As you write, are your characters going non-stop?

By Greg Turnquist

Greg L. Turnquist worked on the Spring team for over thirteen years and is a senior staff technical content engineer at Cockroach Labs. He was the lead for Spring Data JPA and Spring Web Services. He wrote Packt's best-selling title, Learning Spring Boot 2.0 2nd Edition, and its 3rd Edition follow-up along many others.

January 7, 2013

Courtesy of

Since Saturday, I have sifted through Darklight‘s beat sheet again. I decided to start penciling in some timeline stuff. I wanted to have a feel for what was happening and when. This started from my desire to provide some of the proper descriptions like, “the sun had just set” or “the sun had just popped up”, and other such time-sensitive language.

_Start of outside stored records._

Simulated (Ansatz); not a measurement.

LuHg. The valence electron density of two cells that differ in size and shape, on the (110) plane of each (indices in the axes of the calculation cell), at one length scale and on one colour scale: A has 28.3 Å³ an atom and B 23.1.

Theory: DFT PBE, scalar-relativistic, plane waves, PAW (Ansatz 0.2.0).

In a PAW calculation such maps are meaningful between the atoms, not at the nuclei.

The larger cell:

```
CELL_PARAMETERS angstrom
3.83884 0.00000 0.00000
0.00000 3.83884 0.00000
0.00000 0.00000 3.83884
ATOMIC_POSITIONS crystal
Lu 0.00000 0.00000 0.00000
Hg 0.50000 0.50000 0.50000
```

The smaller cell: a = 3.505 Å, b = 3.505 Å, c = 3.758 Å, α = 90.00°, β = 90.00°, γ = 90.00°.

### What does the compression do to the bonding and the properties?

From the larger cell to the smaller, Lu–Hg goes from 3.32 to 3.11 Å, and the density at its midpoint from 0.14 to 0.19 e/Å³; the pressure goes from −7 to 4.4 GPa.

I realized I couldn’t use such expressions unless I knew what time it was during particular scenes. This demanded I go through my spreadsheet of scenes and eyeball what time it was. Nothing big, just started with what day it was, and around what time pivotal scenes took place.
Well I noticed a BIG issue. After two days of story time, I realized my characters hadn’t slept a wink! Who would believe THAT? You can’t mount a successful response to a tyrannical ruler without a little shut eye, right?
Another thing I noticed was that my villain’s timeline didn’t match up with the heroes, also causing a synchronization issue for when they would clash. Working on the timeline exposed this flaw, so I had to dedicate extra time to working out these issues and still having a confident feeling about the flow.
Not only did I need to have timelines match up, I was realizing that by picking WHEN things would synch up would dictate the tension level. Wherever my three sets of spread out characters met each other would probably be a point of tension. Or rather, if I didn’t make it a point of tension, then I would be passing up a keen opportunity to dial up the tension and excitement of the story.
So this was more than a 10 minute task. I typed stuff, erased, edited, and hacked it out over a few hours, picking the points of tension, timing, and conclusion. I knew that this amount of effort would pay off 100 fold, because when it comes actually time to write those scenes, I won’t be stumbling around. Instead, the excitement has almost been mandated.
I have already written a similar junction with the first disaster of the story. In designing the first disaster, I had three different scenes from three different points of view that hover around that point in time. As I wrote it, I found it very easy to dial up the tension, have overlapping dialog where in each scene everyone observes some of the same things said, and communicate different bits of what is and isn’t seen. That nexus is one of my favorite points so far.
I’m also realizing that in certain parts, where the tension seems to be missing, I may need to go back and add more points of view to enhance the experience. When I wrote one part that I have looking forward to writing for months, I somehow seemed to missing the excitement I experienced earlier. Yup, it’s a real learning experience.
After completing all these improvements to my beat sheet, I worked on several scenes. The last one I had just happened to end where the characters manage to make it somewhere and everyone FINALLY gets to crash after being utterly exhausted,  even if only for a few hours. It felt so real and valid to me, that I too felt ready to take a break, so I didn’t write last night. I felt like I was still resting with my characters.
But you can’t rest forever. Tonight it will be time to dive back in and keep on moving.
Happy writing.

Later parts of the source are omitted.